How to maintain quality with a UX checklist
12 minutes read
If you were to buy a car tomorrow, which makes would you consider? Assuming that you had a sensible budget (no supercars I’m afraid) would you consider a Ford, a BMW, a Tesla, a GM, an Audi, a Jaguar, a Toyota perhaps? Of the countless makes that you could choose, there is a pretty good change that your shortlist would include some from one of two countries. Two countries that have come to dominate the global car industry: Germany and Japan.

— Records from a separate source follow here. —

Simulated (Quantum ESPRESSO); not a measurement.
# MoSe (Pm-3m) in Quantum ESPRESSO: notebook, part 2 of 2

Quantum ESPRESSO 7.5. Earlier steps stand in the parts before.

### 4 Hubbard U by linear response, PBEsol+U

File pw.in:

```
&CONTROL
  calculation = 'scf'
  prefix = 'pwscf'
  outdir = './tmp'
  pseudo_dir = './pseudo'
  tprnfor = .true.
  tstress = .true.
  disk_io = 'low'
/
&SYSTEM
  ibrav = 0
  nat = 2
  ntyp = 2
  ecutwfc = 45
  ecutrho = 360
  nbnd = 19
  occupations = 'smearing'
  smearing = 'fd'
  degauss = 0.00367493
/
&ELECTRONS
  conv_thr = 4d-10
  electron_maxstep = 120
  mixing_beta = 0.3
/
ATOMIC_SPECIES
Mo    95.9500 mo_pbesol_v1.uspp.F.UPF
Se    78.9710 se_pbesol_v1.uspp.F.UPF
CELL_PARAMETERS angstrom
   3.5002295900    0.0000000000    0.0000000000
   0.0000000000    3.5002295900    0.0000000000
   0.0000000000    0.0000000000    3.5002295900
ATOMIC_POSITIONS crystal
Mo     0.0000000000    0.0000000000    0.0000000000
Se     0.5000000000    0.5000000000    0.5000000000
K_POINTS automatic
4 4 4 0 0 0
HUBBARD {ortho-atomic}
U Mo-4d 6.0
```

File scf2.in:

Makes such as BMW, Mercedes-Benz, Volkswagen, Audi, Honda, Toyota, Mazda and Nissan produce cars that are popular around the world. What has enabled these manufacturers to march ahead of their French, Italian, American, British and Korean rivals? Why have their cars been chosen by so many drivers? Part of the answer lies in a shared national obsession that has given manufacturers from these two countries an advantage. Something that is deeply steeped in German and Japanese culture: An obsession with quality.
You see it’s no good having a great looking car that’s brilliant to drive if it’s poorly designed, poorly put together and likely to regularly leave you stranded on the side of the road waiting for a tow truck.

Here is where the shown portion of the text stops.